Answered: Determining If Common Values Exist Between Two Pieces of Data
I have an interesting problem that NEEDS an interesting solution. For this example, assume that I have two sets of data that contains words separated by spaces. Set 1 contains 'green yellow orange red silver' set 2 contains 'black blue red white pink green'. I need to find out if any of the values in set 1 are contained in the data in set 2 - in this example, the subset I am looking for contains 'green' and 'red' as these two individual values are present in both set 1 and set 2. The number of exact matches themselves are not important for this project, all I need to know is if there are ANY common values between the two data sets (I think the proper terminology is 'intersection of sets').
I can do this by breaking down one of the sets into its individual components and scripting to check if this information is contained in the other set. For example the scripting logic would be like this 'If [$set 1] Contains 'black'... do this' yet I would have to use a 'For Each... Next' command to loop back a total of six times to check each of the individual values in set 2 via establishing a variable and using 'Regular Expressions' ('... blue red white pink green').
I know that this method will work but it is slow and I have thousands of set 1 data that must be compared to set 2 data (I just scripted this somewhat convoluted logic this morning... it works but it takes some time!). I am curious if any of the EXCEPTIONALLY bright people here know of a more efficient method to compare two sets of data together to see if any common values are present. All I need to know is that either 'Yes' (1) or 'No' (0) concerning the existence of common values between the two sets. If so, how can I go about doing this in Brilliant Database?
The information contained within each data set changes with each comparison (I failed to include that vital piece of information). Because of that dynamic nature, I do not believe that a query would work.
Unfortunately, Brilliant Database will NOT allow you to drop out of a loop when a match is made - that ability would work out extremely nice but once you start a loop, it will run through its entirety regardless of any 'Break', 'Goto... Labels', or usage of 'If' statements. I have tried every trick I know for exiting a 'For Each.. Next' loop prematurely/early and that ability is not present. If you have been able to make this work, please share!
Both sets of data change - there is never a constant or repeatable amount of data. Set 1 may have only one word whereas set 2 may have 12 words. The next comparison could have eight words in set 1 and three words in set two. Because of this dynamic nature of the data, I do not think that a query could be used successfully for this analysis. Looping via a 'For Each... Next' does work but it takes too long for my liking.

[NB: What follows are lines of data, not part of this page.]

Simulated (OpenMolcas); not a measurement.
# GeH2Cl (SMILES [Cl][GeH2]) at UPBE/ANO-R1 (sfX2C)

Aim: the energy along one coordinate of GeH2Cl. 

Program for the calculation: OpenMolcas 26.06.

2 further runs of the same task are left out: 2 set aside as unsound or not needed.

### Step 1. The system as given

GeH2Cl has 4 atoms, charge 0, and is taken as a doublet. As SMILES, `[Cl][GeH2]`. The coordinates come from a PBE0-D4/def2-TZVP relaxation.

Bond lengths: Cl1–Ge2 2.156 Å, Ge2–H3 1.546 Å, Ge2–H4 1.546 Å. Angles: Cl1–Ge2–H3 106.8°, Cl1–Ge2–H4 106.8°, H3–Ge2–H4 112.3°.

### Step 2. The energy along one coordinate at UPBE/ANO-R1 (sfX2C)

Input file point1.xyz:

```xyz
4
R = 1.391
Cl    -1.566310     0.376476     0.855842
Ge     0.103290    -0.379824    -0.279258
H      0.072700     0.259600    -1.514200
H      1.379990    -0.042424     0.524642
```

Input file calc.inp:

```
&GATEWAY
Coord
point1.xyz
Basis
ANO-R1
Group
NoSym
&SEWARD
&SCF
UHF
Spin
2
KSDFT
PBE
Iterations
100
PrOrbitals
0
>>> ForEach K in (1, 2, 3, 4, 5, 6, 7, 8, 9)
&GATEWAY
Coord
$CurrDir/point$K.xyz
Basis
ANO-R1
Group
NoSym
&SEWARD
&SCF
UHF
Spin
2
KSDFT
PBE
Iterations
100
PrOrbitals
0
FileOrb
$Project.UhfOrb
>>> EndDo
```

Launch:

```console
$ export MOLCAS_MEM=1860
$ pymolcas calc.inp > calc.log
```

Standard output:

If you make a simple 'For Each... Next' loop and step through the script line by line I suspect that you will see that it will loop the whole original number of loops regardless of any attempts at exiting the loop early. I have tried all options that I am aware of and NOTHING would change that. Changing the value of the variable controlling the number of loops did nothing, 'Goto Labels' was ignored, and various attempts at using VBScripts (which Brilliant Database claims to support) had no affect.
I would love to see this ability actually work within Brilliant Database but it does not. I reported this bug to Brilliant Database last year and received a rely that they, too, were able to replicate the problem and said that it would be corrected in future releases (this was prior to V10 coming out) yet it still exists. I have not tried it in v10.54... maybe it has been fixed but I know it does not work in v10.5. If you were able to make it work in the current release version I would greatly appreciate knowing what you did!
For argument's sake, assume 12 words as a maximum for set 1 and set 2. In actual practice, 12 words should be the maximum for one set while the other set could have hundreds (limited only to the number that can be held in a Recordset). That would be a massive query (if that is what you are thinking). Yes, I realize that this is an odd problem but that is what I am trying to tackle! Given the constraints of the problem, I do not think that it can be dealt with in a simpler fashion.
I have tried that and it does not work. I will post an example later to demonstrate that once you start a 'For Each... Next' loop in Brilliant Database that it cannot be stopped early regardless of what instructions/scripting are included instructing it to do otherwise. I have fought this issue for a very long time.
I seem to have completely misunderstood what you are trying to do.
I assumed you have a record selected that contains a field which could contain upwards of 12 words, and you wanted to run a search to see if any other records from a different folder contained any of the 12 values from the selected record.
Sounds to me now like your trying to compare a batch of records against another batch of records.
The information I need to know is whether or not both data sets contain any of the same 'pieces' (in this example, 2851 and 2768 appear in both variables). There are slightly more than 105K records that will be compared to the second variable (note that the second variable may change each time the analysis is run so it, too, is dynamic). I am able to get correct answers now using my method but it is slow. I am going to test out MacHeuS's suggestion shortly.